This blog post will explain in detail the technology used and how I managed to host everything 100% for free (except for the domain). Part of the reason I started this blog was to have a public record of my learning moments as well as something I could refer back to in 20 years to see what the heck I was doing at age 21 and to reflect on how far I had come as a developer. So without further ado, let the story begin!
It all started late one night, or should I say morning (ahem) when I was checking the availability of random domains, I decided to check if my full name was available as a .com or similar and lo and behold, it was!
I've always wanted a nice domain that was relatively short and contained my name but as you might image anything like liam.com or liam.net had been taken, even liam.nz! Thinking about it further I realised that a .nz domain might limit me in terms of my geographic representation (does that even make sense?). What I mean is that if I were to work overseas at any point and I gave people my .nz domain, it might seem a bit weird. I decided that a .com is the most generic, well known and nation agnostic TLD (unlike .org or .nz).

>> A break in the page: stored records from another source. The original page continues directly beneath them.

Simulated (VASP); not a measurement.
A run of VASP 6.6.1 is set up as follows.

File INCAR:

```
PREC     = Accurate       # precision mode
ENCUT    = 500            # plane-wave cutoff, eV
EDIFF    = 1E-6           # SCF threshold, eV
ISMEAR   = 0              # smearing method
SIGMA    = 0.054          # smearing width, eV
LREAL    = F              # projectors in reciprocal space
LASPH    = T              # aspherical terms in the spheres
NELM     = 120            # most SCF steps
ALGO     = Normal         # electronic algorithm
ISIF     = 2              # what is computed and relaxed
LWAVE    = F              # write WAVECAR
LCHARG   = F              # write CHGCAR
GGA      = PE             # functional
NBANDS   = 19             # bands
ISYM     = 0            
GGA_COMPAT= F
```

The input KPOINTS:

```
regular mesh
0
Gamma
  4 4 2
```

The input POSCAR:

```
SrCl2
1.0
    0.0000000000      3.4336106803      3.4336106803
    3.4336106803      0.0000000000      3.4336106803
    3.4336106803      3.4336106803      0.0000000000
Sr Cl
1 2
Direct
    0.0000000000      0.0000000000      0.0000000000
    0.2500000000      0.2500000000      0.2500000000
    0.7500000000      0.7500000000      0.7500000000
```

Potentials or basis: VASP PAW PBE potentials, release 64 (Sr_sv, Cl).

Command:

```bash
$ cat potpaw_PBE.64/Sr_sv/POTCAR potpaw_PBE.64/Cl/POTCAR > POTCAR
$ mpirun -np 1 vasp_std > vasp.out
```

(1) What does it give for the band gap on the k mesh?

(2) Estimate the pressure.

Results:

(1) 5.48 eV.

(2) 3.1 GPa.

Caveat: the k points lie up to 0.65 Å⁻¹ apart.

Another consideration was that anything that was my first name plus some weird portion of my last name just wouldn't look good. At least with my full name, people would be able to derive it if they were contacts with me on messenger or email for example. Also, [fullname].com is just cool and sounds really professional.
So with that I was decided and shopped around to find the best deal on that domain and found an aggregation website that identified spaceship.com as the cheapest option at just USD$0.99 for the first year (using a promo code) and something like $9USD renewal.
After purchasing the domain I quickly added an A record to confirm everything was working (just pointing it to my existing home server IP address). Spaceship had a great DNS propagation check tool and the DNS record propagated within seconds (admittedly I use Cloudflare's 1.1.1.1 CDN which may have speed up the process for me)
With a shiny new domain to play with, I now had the question: where should I actually host my new personal website? Initially I thought I would host it on my home server as I had done in the past. My current home server consists of a nanopi neo running an nginx web server, proxying php requests to php-fpm. For database, I had set up a mysql server and for email I was running a postfix/dovecot server with postfixadmin on a Raspberry Pi 3.
This setup has caused problems for me in the past however, for example my Raspberry Pi has already killed two SD cards and my websites have been down several times due to a configuration error or network error or simply a cable being pulled out by accident. So I decided a better solution would be to opt for some sort of cloud solution, something that would still be free but would be hassle free and always available. Then it hit me, I can use Gitlab Pages from Gitlab (my online git server provider of choice)! This would allow me to to add a deploy workflow which would automatically deploy my website every time I pushed something to my repository.
I then started researching Gitlab Pages, how to set it up and particularly I was interested in the performance since I didn't want to loose the fast loading and low latency I was achieving with my server. Pinging Gitlab's ip addresses, I was getting roughly 30ms of ping whereas with github pages I was getting around 5ms. Upon further investigation I discovered that GitHub uses Fastly as their CDN service which happens to have servers in NZ but Gitlab only has servers in the US (on Google Cloud Platform) making it significantly slower from outside the US.
To compare it to my home server I decided to test the response time for accessing the favicon.ico on one of my existing self-hosted websites. My self-hosted website took on average 10ms to respond to a GET request for a favicon compared to only 5ms on average on Github pages, a 2x difference! With these metrics providing really good results I was happy to settle on GitHub pages for hosting.
Since I've selected GitHub pages as my hosting, I am somewhat limited in terms of technology stack, the only real option being a fully static deployment option. Having worked with it a little bit and more than any other front-end framework I decided I would use Vue.js and the Vue router to create a single page application (SPA). This allows me a lot of the flexibility of a php or Node.js server deployment without an actual server (using Javascript to make dynamic pages and record state where necessary). I also opted to enable Typescript for more strict typing and confidence that there won't be unexpected runtime errors (or at least less).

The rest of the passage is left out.